Mud, mud and more mud

SouthernPride

Songster
11 Years
May 8, 2011
321
27
196
Olive Branch, MS
I've got a real issue with mud. We live in the mid-south (mud-south), and have had my coops and pens for 4 years now. Never have we had such a problem as this year with the snow, ice and rain. I was taking the soiled hay from the coops and putting it in the pens, I thought everything was good until I started raking the hay out of the pens. I must be 6-8 inches thick. It stinks to high heaven too. The more I rake out the more water comes to the surface. I can't even walk out there without holding on to the pen fence. It is on a slight slop so I've been able to channel the water but with eggs hatching any day now, I want to get this dried up.

Is there something I can put down that with help absorb the water and I can leave it there? If I put more clean dry hay it will just sink into the mud when I step on it and continue to create this cesspool.
 
How about wood pallets to walk on until it dries?
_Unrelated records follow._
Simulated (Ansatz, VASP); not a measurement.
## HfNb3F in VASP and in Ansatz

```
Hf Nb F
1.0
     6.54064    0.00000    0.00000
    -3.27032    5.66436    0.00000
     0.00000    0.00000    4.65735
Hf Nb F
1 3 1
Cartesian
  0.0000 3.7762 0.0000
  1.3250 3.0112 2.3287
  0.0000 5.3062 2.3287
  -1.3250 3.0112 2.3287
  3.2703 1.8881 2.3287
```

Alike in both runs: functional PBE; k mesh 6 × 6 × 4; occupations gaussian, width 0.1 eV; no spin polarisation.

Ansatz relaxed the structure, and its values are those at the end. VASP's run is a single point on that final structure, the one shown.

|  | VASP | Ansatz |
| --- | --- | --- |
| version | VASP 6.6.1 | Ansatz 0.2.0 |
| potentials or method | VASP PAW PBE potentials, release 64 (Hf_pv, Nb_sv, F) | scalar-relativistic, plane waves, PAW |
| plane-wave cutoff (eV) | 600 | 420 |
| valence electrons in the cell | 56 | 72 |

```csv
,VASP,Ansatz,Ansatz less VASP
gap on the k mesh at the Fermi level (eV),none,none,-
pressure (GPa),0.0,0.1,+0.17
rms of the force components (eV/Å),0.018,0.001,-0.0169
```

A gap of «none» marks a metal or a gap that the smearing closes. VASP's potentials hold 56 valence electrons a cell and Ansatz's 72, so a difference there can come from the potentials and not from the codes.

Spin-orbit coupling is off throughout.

I don't think there's much else you can do but improve the drainage.
 
How about wood pallets to walk on until it dries?

I don't think there's much else you can do but improve the drainage.

I had a similar problem in my goat pen one year and using pallets worked great -- and you can get them for free! If you look/ask around, you might even be able to find some that have close set top boards, so that they are basically like decks. (I am a pallet fanatic......) If you can't find those, you can stuff the cracks with straw quite easily.

One things to bear in mind is that rats and mice like to live under pallets, so be sure to be prepared for that....
 
We had an awfully muddy winter too, and this past week nothing but rain. I'm hoping for some sun this week to dry things up bc it's awful in my duck run. They love it tho lol
 
Strange thing I've noticed with my duck-muck is that it seems to "float" ...like if you take a shovel-full of dirt out, the ground underneath the 2-3 inches of muck is fairly dry. And the same ground just outside the pen with no grass on it is also dry. I wonder what it is about all the duck poo that makes it do that? Or maybe the ducks are compacting the ground? Doesn't seem possible as little as they weigh...
I don't know what to mix in the dirt to make it not do this either. Tried sand and it seems to just get buried under muck.
 
Sometimes when the soil has been compacted and there isn't much by way of organic matter in the soil, it becomes like a solid mass that sheds water. It's fairly common in permanent barnyards where there are no roots in the soil anymore and the topsoil is constantly compacted by foot/hoof traffic. Sand actually makes it worse as it percolates into the soil and makes something akin to cement.
If you want to improve that soil, you can partition parts of it off from the animals and amend it with good compost and then plant some cover crops on it -- like clover, bell or fava bean, etc. -- when that grows you can either chop it into the soil, or let the animals back on it to graze it down and return it to the soil with their manure. The key is rotation so that each patch of soil gets a break from having every scrap of organic matter picked clean off of it and tramped down. If you have to have animals on it all the time, you can also construct wire covered decks that you place over "resting" soil, which allows plants to grow but keeps the animals from picking them right out as they can only access the portions that grow above the wire. If the "decks" are of manageable size, you can move them around as needed.
 
Here, I have the pen on a 2% slope. I add chopped straw from time to time so we have a nice compost base. At the downhill side I have a shallow hand-dug channel to direct the water to raised garden beds.

The water needs to be moved away from the pen.

Then, you can put down some landscape fabric, and put smooth pea gravel over that (it keeps the mud from pumping up through the gravel), or place 2 inch (more or less) diameter hardwood poles down next to each other and then chopped leaves and a little straw over that. The poles will start to break down and absorb water - if you have some poles that are already on the old side, starting to break down, that would be better.

Stink comes from organic matter (manure, plants - like straw or hay) breaking down without oxygen. Water drives out oxygen. So getting more oxygen into the mix, by using stiff high-carbon material can help. Coir blocks might be an idea - they come dry and compressed, and absorb water. Once wetted up, they have a nice bulk to them.